Reese is a retired athletic director, a veteran honorably discharged in 1976, and, since January of 1990, a member of the Walkerton Town Council. On Tuesday, the town of Walkerton will decide if they send him back for another term.
Reese did not ask for the questions in advance. He answered quickly, in the cadence of a man who has rehearsed nothing because he has not had to.
"The thing that probably drives me the most," he said, "is being a team leader to our great councils, a servant leader, a leader that helps other people out."
Walkerton is a town of roughly 2,000 people in St. Joseph County. It has a single high school, John Glenn, named for the astronaut and senator. It has a downtown, a few churches, and, increasingly over the last decade, a list of new public spaces: a library, a community center, a Veterans Park, a splash pad, and pickleball courts. According to Reese, those projects and others have been built with roughly $60 million in grants and private donations.
"Since I've been in office," he said, "Our team (Town Council, Town Administrator, Clerk-Treasurer) have learned how to find grants and donations and to do a lot of different projects for our town without costing the taxpayer any money at all."
Some of those grants come from the State of Indiana. The Community Crossings Matching Grant Program, administered by the state's Department of Transportation, funds local road and bridge work on an 80-20 match for towns of Walkerton's size. It is the kind of money that pays for the sidewalk extension to John Glenn High School that Reese says he wants to see finished in his next term. But most of the donations, though, come from one family.
"We have one tremendously generous family in the town of Walkerton, which is the Hiler family," Reese said. "They have been responsible for helping us build a new library, the community center, the pickleball courts, and some things at the park."
The Hilers, he explained, have ties to Walkerton through John Glenn High School and through Hiler Industries, a longtime local business. He described them as "very strong supporters of the town of Walkerton in a lot of different ways."
The relationship between a small town and a generous family is the kind of arrangement that does not explain itself easily in campaign brochures, and yet it is, in many small American towns, how things actually get built. State grants reward the prepared. Our Town Administrator has to know where to look, how to write the application, and how to keep the town's paperwork clean enough that the next award is easier to win. Major private donations require something harder: years of trust, kept relationships, a council willing to steward the money in a way that makes the next gift easier to ask for. Most of what Walkerton has built in the Reese era exists because someone made the call, followed through, then made the next call.
When asked which of the projects he is proudest of, Reese named two.
The first was the Veterans Park, dedicated in 2021. "I'm a veteran, and I got honorably discharged in 1976," he said, "I'm a strong proponent of our military and a strong proponent of our country."
The second was the community center, which opened last year. He talked about it less as a building than as a use. "It gives an opportunity for people now to have different kinds of occasions, whether it be a graduation or a reunion or a family get-together, Christmas, Thanksgiving," he said. "It gives people in Walkerton a place to go where they can have their families come in and fellowship together."

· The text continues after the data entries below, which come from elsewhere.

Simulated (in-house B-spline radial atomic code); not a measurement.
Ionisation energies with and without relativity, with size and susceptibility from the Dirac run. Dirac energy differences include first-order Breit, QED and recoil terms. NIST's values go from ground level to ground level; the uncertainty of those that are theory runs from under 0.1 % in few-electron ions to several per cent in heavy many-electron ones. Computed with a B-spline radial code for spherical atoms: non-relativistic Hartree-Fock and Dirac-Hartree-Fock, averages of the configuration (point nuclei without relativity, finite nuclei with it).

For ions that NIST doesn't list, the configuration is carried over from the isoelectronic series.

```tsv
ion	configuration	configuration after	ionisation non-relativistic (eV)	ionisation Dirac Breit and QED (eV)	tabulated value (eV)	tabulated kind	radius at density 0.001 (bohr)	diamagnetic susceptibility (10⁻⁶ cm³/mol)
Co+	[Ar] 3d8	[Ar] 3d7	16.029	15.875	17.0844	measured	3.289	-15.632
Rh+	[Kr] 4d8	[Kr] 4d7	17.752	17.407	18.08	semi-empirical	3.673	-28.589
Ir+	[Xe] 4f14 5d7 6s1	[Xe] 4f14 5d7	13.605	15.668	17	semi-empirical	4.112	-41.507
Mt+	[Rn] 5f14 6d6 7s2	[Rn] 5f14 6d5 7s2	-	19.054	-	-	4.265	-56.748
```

If voters return him to the council Tuesday, two priorities sit at the top of his list. The sidewalk to the school is one. The other is a new building for the Christian Community Food Pantry, which Reese said the council is helping plan. The construction, he said, will be funded entirely through grants and pantry money.
When asked what he wanted residents to know about him that wasn't on a yard sign, Reese paused and came back to where he started.
"It's way beyond politics. It's people. It's trying to help the people in Walkerton to have better communities and better places, things that they can do with their families. Just having things in town that is going to make their lives better."